No. I'd try 2.3, the newer drivers may fix.
-
-
So, i have tested with the newest 2.3 build, but still the same issue. The watchdog times out. I think there is no other solution, as to RMA the board.
-
I think there is no other solution, as to RMA the board.
Did you try out high up the mbuf size? Could be a solution but is also based on the
amount of RAM inside of your pfSense box! If to less RAM is there after doing so, you
will end in a booting loop. With 8 GB you will be fine using 500.000 or 1.000.000.
Could solve it, but is not a must be! -
@BlueKobold:
I think there is no other solution, as to RMA the board.
Did you try out high up the mbuf size? Could be a solution but is also based on the
amount of RAM inside of your pfSense box! If to less RAM is there after doing so, you
will end in a booting loop. With 8 GB you will be fine using 500.000 or 1.000.000.
Could solve it, but is not a must be!Yes i tried that. It works a Little bit better, but the timeout is still here on high load.
-
Today, i searched the exact specs from my previous board, which i used as a pfsense box. It was a Supermicro X10SBA, which uses a Intel i210-AT chipset for the NICs…EXACTLY the same chipset, which is on the X1SBA-LN4F. So, how is it possible, that there are such problems (e.g. the "watchdog timeouts") on the newer board, which contains rhe same NIC chipset? On the older X10SBA i had NEVER suvh problems, this board was running over 1 year without any issue, since the first day i set up pfsense.
-
Today, i searched the exact specs from my previous board, which i used as a pfsense box. It was a Supermicro X10SBA, which uses a Intel i210-AT chipset for the NICs…EXACTLY the same chipset, which is on the X1SBA-LN4F. So, how is it possible, that there are such problems (e.g. the "watchdog timeouts") on the newer board, which contains rhe same NIC chipset? On the older X10SBA i had NEVER suvh problems, this board was running over 1 year without any issue, since the first day i set up pfsense.
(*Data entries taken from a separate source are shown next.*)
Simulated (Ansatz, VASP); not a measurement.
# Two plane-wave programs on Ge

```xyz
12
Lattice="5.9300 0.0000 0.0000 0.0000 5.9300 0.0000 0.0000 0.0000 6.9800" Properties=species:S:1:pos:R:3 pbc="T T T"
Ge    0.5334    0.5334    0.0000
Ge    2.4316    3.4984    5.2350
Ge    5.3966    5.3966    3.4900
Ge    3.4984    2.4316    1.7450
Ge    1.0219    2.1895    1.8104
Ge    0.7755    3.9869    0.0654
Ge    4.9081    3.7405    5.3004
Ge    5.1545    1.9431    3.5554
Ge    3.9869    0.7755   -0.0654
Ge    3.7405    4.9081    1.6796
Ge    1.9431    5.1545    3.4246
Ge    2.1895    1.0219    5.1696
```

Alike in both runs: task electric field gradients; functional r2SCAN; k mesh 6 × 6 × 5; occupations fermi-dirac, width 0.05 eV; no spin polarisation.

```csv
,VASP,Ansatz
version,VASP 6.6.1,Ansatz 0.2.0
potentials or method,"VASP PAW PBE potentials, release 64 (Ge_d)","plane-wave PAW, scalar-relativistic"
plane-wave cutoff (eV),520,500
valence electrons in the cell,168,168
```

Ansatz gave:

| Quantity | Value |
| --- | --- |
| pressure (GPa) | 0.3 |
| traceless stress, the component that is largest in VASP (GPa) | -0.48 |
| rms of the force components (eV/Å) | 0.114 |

It's not the i210-AT that's the issue from what we can tell. Port 1 is fine. It's ports 2,3 and 4 that have the issues. It was posted very early in the thread that ports 2,3 and 4 are connected to the PCIe lanes via a PCIe switching chip, the Pericom 608GP. It seems there is some sort of hardware design issue in the original board that causes the watchdog timeouts on the 3 ports attached to the 608GP. Whatever the issue, SM states that a hardware modification was done (don't specify on what) which corrects the issue. Have been up 70 days with no issues after getting my board back.
Now if the X10SBA uses the Pericom 608GP chip, it would seem that SuperMicro didn't make the same mistake on that board as they did on the X1SBA-L / LN4F boards.
Edit: the X10SBA uses the PLX_PEX8605 PCIe switching chip, not the Pericom 608GP. Looks like that's the difference between the board with timeouts vs the one without.